Senses of Cinema offers an essay illuminating the “Navajo English” subtitles, but here I’ll remark that the broken subtitles are one of the most brilliant facets of Film Socialisme. Not only do they reinvent the subtitle as an abstract, haiku-like poetic commentary, they also call up how Godard first watched Hollywood movies at the storied Cinematheque Francaise in post-war Paris. Without the benefit of French subtitles, Godard trained his focus away from dialogue and script-based storytelling; as a result he developed a rare appreciation for the pure audio-visual properties of film art, which he later applied to revolutionize cinema.

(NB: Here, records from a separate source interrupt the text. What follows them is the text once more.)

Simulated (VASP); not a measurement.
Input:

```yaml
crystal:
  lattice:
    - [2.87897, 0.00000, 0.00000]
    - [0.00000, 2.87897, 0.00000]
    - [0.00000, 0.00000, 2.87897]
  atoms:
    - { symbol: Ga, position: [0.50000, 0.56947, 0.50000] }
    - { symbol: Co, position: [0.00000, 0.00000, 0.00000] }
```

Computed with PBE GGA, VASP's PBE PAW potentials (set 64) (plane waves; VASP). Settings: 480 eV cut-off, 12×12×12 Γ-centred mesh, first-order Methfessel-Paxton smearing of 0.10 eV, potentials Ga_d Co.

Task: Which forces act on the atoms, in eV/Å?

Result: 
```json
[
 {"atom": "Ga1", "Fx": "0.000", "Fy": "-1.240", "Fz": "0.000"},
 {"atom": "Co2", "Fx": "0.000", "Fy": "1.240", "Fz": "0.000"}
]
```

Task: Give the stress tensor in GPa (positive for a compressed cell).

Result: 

But why Chinese, do you ask? Aside from it being my ancestral tongue (albeit one I can barely manage to speak proficiently, though recording the voiceover certainly offered a healthy if painful opportunity to practice), Chinese has the most native speakers in the world by population. And as media outlets repeatedly remind us, China is poised to dominate the world economy in the 21st century; by extension, its impact on world culture will be no less significant. The movies will be a critical flashpoint in this shift in global culture; a new Zhang Yimou-directed Chinese blockbuster starring Christian Bale is but a sign of things to come. So I made this video partly with the intention of turning the world’s billion-plus Chinese-speaking population into Jean-Luc Godard fans, in the hope that this may continue his indelible influence on the future of world cinema. As mind-crushing blockbuster filmmaking is becoming the lingua franca of global popular cinema, Godard’s iconoclastic spirit is needed more than ever.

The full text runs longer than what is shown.